Michael Wayland / CNBC

DETROIT — The United Auto Workers union plans to implement targeted strikes at certain plants against the Detroit automakers if tentative contracts are not reached with General Motors, Ford Motor and Stellantis, according to union officials briefed on the matter Tuesday night.

That plan could change based on how negotiations continue up until an 11:59 p.m. ET Thursday deadline, according to two sources who spoke to CNBC on condition of anonymity because the plans have not been made public to the union members.

Targeted strikes refer to work stoppages only at certain plants involving local contract issues that many, if not most, plants have. That’s compared to national strikes where all union members exit plants, which occurred four years ago during the last round of negotiations against GM.

UAW President Shawn Fain is expected to outline the strike strategy to the broader union membership at 5 p.m. ET Wednesday during a Facebook Live event.

UAW President Shawn Fain addresses union members during a Solidarity Sunday rally in Warren, Michigan, Aug. 20, 2023

Michael Wayland / CNBC

Fain and other leaders have continuously said they have a plan if deals are not reached by the deadline, including the potential of striking at all three automakers and having roughly 146,000 UAW members take to picket lines instead of factory lines.

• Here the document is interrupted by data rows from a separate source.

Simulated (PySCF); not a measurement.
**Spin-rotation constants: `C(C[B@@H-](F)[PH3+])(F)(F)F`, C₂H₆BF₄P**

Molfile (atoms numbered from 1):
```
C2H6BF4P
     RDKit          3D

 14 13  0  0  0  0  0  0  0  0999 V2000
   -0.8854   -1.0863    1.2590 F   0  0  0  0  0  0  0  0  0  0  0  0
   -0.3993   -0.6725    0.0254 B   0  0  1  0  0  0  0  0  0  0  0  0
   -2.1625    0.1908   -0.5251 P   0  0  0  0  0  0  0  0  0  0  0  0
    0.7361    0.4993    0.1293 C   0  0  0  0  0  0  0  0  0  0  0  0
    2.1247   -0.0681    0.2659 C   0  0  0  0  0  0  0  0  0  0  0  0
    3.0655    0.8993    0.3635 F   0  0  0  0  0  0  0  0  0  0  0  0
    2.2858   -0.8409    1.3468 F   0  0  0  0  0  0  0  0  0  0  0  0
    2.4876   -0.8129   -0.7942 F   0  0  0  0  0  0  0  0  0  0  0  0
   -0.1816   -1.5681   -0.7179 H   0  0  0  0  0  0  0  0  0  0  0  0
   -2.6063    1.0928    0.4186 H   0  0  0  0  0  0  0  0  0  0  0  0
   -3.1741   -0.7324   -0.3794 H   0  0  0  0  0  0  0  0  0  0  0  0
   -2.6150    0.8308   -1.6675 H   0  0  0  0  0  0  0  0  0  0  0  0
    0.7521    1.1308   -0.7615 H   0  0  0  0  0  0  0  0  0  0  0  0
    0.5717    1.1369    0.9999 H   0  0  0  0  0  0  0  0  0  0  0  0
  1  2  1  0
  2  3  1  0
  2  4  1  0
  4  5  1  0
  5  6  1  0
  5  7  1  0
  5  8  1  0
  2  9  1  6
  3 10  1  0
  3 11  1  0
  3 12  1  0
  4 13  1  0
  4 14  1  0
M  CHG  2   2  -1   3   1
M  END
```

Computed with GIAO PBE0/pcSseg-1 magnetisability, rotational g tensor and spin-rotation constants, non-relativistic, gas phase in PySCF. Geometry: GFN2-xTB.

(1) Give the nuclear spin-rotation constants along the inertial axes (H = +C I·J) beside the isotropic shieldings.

Conducting targeted strikes can be complex, as it’s not clear how one plant will impact others. The actions could potentially send non-striking union members to unemployment lines, if their state allows them to collect any benefits due to being out of work as a results of a strike.

Companies also can counter by choosing to lock out workers (denying employment) or by hiring permanent replacement employees for striking workers.

Targeted strikes will save the union cash, as they won’t have to give “strike pay” to as many members from its $825 million strike fund.

The fund pays each eligible members $500 per week, which would mean it has enough cash for roughly 11 weeks if everyone went out on strike. However, that doesn’t include health-care costs that the union would cover, such as temporary COBRA plans, that would likely drain the fund far more quickly.

The UAW declined to comment on the strategy, which was first reported Tuesday by The Detroit Free Press. The paper said the plan was being called “stand-up strike as opposed to the sit-down strike in 1936 and ’37.”

Following reports of the union’s plan, Ford CEO Jim Farley said late Tuesday night the company remains “optimistic that we can reach an agreement with the UAW in the next two days.”

Farley said negotiators are sleeping at the company’s offices as they attempt to finalize a deal with the union.